The Fishwife Marching with Liberty
Contemporary Engraving of the poissardes
Marching Hand-in-Hand with Liberty

The rhetorical form of the eighteenth-century political pamphlet owes as great a debt to the female speech of the marketplace. In the closing years of the Old Regime the production of political poissardes, written mostly by lawyers in the voices of fishwives, became increasingly widespread. The Bouquet, for example, became a popular satirical pamphlet genre for offering ironic compliments to the King. The adoption of this voice became a sign of popular legitimacy for the newly emergent political classes of the revolutionary period.37

The poissarde, was also a central figure of Carnival, both as a theatrical persona and as a written form. The literary transvestism of men appropriating women's voices, and the rhetorical masquerade of pseudo-phonetic representations of speech in written form were given religious legitimation at Mardi Gras, and as post-Lenten forms of comic release. Because of the association of the fishwife with Lenten observance, the poissarde, genre was also appropriated, in carnivalesque form, by church leaders, to militate against efforts to reform the Church along Jansenist lines.

After 1789 the monarchy and the aristocracy could no longer control the sites of legitimate free speech within French society. The collapse of the Bourbon monarchy after 1789 sent the cultural institutions formed during the last several centuries of its reign into total disarray, not least of all the salons of the aristocracy and the rituals of the market women of Paris. New sites of cultural power, like the revolutionary salons of Mme Roland and Mme de Staël were constituted along political lines, reflecting the shifting force fields within the new National Assembly rather than the hierarchical channeling of patronage through networks controlled by the court and the higher aristocracy. Now it was the politics of political faction, rather than those of court intrigue that would determine the influence of eloquent elite women in the world of public affairs.

The monarchy was also rapidly losing its grip on popular political expression. On July 14, 1789, the King's cherished fishwives were central participants in the Parisian crowd that brought down the Bastille. Women from the market of the district of St. Paul went in delegation to the new municipal officers on July 20, 1789, in order to make their opinions on events known. In late August, the King made clear to the mayor of Paris, Jean Sylvain Bailly, that he did not want to receive any unauthorized delegations of market women at Versailles on his Saint's day, because of a fear of popular demonstrations. No one listened.

United Fishermen Poster
Fishwife in the Tricolor (click to enlarge)

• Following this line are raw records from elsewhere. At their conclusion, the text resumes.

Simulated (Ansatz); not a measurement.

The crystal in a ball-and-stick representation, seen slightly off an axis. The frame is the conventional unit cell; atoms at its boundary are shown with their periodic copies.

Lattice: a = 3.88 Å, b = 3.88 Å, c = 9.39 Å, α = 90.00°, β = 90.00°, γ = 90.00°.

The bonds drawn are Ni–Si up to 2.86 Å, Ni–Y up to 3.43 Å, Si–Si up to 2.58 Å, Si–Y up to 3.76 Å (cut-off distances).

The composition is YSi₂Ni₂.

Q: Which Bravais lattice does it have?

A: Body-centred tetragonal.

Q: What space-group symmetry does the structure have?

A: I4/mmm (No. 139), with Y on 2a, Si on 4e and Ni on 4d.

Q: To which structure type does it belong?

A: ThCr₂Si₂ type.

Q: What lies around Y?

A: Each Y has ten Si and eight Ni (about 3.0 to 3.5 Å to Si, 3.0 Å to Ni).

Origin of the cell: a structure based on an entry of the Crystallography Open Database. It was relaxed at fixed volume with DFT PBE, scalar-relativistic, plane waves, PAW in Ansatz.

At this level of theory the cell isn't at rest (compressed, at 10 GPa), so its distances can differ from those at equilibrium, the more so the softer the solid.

On October 5, 1789, processions of market women led the massive march to Versailles that brought the King and the royal family back to Paris and ensured the ratification of the Declaration of the Rights of Man. This overt break of the fishwives of Paris with the Crown was looked upon with horror by that acute observer of popular culture, the writer Antoine Rivarol, who noted in disbelief that people confused the poissardes who marched on Versailles with the fish sellers of Paris. Those who betrayed the King, were, in fact, in his words "false poissardes," mere impostors. Fish sellers had, inconceivably, become revolutionaries.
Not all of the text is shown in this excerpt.